Size matters to the federal government, but defining size is no small matter.

At stake are billions of dollars in government contracts and loan guarantees, along with the survival of the businesses that depend on them.

The U.S. Small Business Administration held a public hearing Tuesday in Denver, one of 11 cities it is touring, on revamping its size standards.

The SBA defines "small" across more than a thousand industry classifications, juggles 37 size levels and measures size in terms of employees and revenues, said Gary Jackson, assistant administrator of the SBA's Office of Size Standards.

It could be another two years before a new, more simplified set of standards comes into place, he said.

"Everything is on the table," Jackson said.

The federal government must direct 23 percent of its procurement dollars to small businesses, which also have access to government guaranteed loans.

But SBA critic Lloyd Chapman, president of the American Small Business League, argues corporate giants siphon off billions of contract dollars each year set aside for small businesses.

A study last September from the Center for Public Integrity found that 30 percent of defense contract dollars reportedly going to small and minority businesses actually ended up in the hands of top defense contractors, he said.
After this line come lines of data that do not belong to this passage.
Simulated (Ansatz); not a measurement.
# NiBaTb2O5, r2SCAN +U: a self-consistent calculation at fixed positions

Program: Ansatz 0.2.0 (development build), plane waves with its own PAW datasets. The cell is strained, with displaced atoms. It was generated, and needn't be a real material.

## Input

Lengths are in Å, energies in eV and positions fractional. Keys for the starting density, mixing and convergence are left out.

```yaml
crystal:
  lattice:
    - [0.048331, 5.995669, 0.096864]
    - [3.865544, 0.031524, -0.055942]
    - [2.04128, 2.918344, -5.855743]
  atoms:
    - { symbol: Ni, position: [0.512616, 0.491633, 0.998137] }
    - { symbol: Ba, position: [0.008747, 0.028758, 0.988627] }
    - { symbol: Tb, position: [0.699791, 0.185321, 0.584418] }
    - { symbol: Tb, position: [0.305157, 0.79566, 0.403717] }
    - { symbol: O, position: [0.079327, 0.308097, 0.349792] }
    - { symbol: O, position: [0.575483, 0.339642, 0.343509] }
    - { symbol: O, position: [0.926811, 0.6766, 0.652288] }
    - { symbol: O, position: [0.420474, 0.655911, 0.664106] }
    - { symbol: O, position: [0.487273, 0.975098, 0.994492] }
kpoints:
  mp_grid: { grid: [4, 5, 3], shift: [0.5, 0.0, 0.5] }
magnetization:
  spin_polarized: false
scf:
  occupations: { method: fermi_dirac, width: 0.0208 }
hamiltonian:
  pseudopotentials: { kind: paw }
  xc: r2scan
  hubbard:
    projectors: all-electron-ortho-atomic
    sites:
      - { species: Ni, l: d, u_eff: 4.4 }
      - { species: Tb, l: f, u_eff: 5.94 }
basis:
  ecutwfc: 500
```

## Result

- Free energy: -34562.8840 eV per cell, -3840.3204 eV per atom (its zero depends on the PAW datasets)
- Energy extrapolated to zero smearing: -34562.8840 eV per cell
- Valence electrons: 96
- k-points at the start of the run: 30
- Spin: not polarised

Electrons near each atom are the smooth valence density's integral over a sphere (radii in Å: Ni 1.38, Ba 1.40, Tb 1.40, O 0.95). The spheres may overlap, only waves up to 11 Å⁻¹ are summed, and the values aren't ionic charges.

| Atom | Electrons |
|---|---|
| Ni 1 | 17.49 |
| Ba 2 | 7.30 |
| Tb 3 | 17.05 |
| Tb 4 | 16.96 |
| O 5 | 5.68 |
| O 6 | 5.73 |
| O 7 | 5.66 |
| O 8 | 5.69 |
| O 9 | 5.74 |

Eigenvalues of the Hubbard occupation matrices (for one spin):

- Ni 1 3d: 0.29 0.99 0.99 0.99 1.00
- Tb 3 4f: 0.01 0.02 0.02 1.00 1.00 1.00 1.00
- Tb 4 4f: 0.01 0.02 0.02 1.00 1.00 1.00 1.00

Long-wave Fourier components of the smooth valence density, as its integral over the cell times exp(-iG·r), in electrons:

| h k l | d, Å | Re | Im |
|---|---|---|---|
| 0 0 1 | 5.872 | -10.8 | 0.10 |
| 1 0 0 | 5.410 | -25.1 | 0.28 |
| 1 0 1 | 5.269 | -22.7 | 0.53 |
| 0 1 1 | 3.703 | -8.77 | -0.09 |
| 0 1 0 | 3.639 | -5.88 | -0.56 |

"They are able to gobble up the opportunities that should be going to small business," testified Lloyd Lovell, head of LFL International, a small Denver construction firm.

That most often occurs when big companies acquire small businesses and keep their contracts, which can stretch for 20 years or more.

One of the more controversial proposals under review would "grandfather" businesses holding such contracts, a move that Lovell and other small-business groups oppose.